Zin is in, in a primitivo way

by PHILIP WHITE - from The Indepedendent Weekly 22 August 2008



Kevin and Helen O’Brien, of Kangarilla Road, hosted a brave tasting at The Lion last week. It’s always risky, presenting your wines on the blind, against direct rivals, but doing it with confounding and difficult varieties like zinfandel and primitivo is a real gamble. These ancients are so deep in tradition, contradiction and mystery, that they make that elusive will-o-the-wisp, pinot noir, look easy.


When I was Sex Pistol-whipped punk with ripple soles and no respect, I was amused by this new zin thing from California. But it took more than a “ZIN IS IN” badge and a set of papal purple lips to unlock the secrets of such an ancient freak. California told us that zinfandel was a Spanish mission grape which had morphed or mutated or whatever in the stiff chill of the High Sierra, and was therefore unique to California.


It was a surprise to soon discover Cambrai, in McLaren Vale, made zin. It was in Western Australia, too, which seemed as far away as California thirty quick years ago.


Winemakers were scared of zin: it regularly grows grapes of widely-ranging ripeness. When cabernet grows dead reliably, like weeds, well, why would you worry with something so hard to grow, difficult to pick, weird to vinify, and nearly impossible to sell. When I eventually found some zin in Margaret River, I was astonished to discover bunches with great fat sweet berries as big as table grapes, nestled there beside normal sized ones and others like bitter little lentils.


This presents real problems when deciding when to pick: some of the bunch has almost obscene sugar, the rest is tight with bitter acid. So it’s possible to get wines which seem like a blend of jam and lemon juice.

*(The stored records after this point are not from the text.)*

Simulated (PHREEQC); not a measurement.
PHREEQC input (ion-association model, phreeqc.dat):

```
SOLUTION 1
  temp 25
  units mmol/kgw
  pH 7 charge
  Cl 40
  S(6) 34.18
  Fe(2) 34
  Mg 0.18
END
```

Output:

At Cape Mentelle, David Hohnen gradually beat his zin into something resembling submission, and I recall recommending one sixteen or seventeen per cent brute that tasted like “King Kong in Manolo Blahnik stilettos”. That pleased the Mentelle PR lady no end: that style was their goal.


Eventually Chris Ringland went off to Puglia, Italy’s heel, and made very successful La Corte primitivo, which by then was thought to be zinfandel, and was indeed the most prolifically-grown grape in Calabria. This, and other cult items, like the A-Mano, made by American Mark Shannon in Italy’s south, began to appear on lists like the off-the-wall fruitcake of the Exeter.


Fruitcake’s the word for primitivo, too. You can get wine which tastes as complex and fruity as fruitcake, but soused in acid and alcohol that could be kirsch and lemon juice. Otherwise, the wines tend to be too big, strong, fat and dumb, like the strange beasts we were offered from the Adelaide Hills during recent years: prematurely aging, leathery, sweet-and-dry reds.


Helen O’Brien’s research now shows that primitivo has thousands of years of history, while zinfandel doesn’t quite stretch back two centuries. We do know now that both, if indeed they are much different, descended from the ultra-rare crljenak kasteljanski of Croatia. The thirsty seafarers of the Mediterranean had it growing all over Italy’s sole way back in antiquity; but, true to form, the Italian agricultural bureaucracy never mentioned primitivo until forty years after zinfandel was first documented in the USA, around 1870.


Of the sextet of primitivo presented at The Lion, my highest points went to the Layer Cake 2006 (13.4%; $20; 92+) made in Puglia by Jayson Woodbridge. Its lower alcohol gave it vibrant ozone and blueberry tones; its tannins crunchy and rough. On the other hand, the ancient Italian house, Feudi di San Gregorio/Tenuata Ognissole’s Primitivo di Manduria 2006 (14.4%; $22; 92+) seemed very tidy and well-formed, with delicious ripe raspberry, like grenache, and zingy, sherbety acid. The Kangarilla Road Fleurieu Primitivo 2006 ($22; 16%; 88++ points) seemed not quite ready, with its incredible iron/cassis/framboise explosion of fruit suddenly leaving me with persistent, challenging tannin that made me yearn for large amounts of hearty Italian tucker.


My average score for the six zinfandels was a full ten points short of the primitivos. The Seghesio Home Ranch Sonoma 2006 ($32; 15.5%, 88) from an 1895 planting, was the best Californian, with just enough deep cherry to counterplay its abrasive, hunger-provoking tannin. Locally, the Kabminye Barossa 2006 ($38; 16.3%; 88+) seemed similar - in its vibrant ozone freshness - to the Layer Cake, despite the large alcohol difference, and its weird counterpoint of cassis and prune syrup with lemon juice and hot alcohol.


Then the Kangarilla Road Black St Peter’s 2006 ($34; 15.5%; 88+), from those 1975 plantings of Cambrai, which the O’Brien’s bought eleven years ago, was classic schizozin: an entertaining see-saw of fruit liqueur, licorice and lemons, finishing, of course, with that omnipresent, staunch tannin.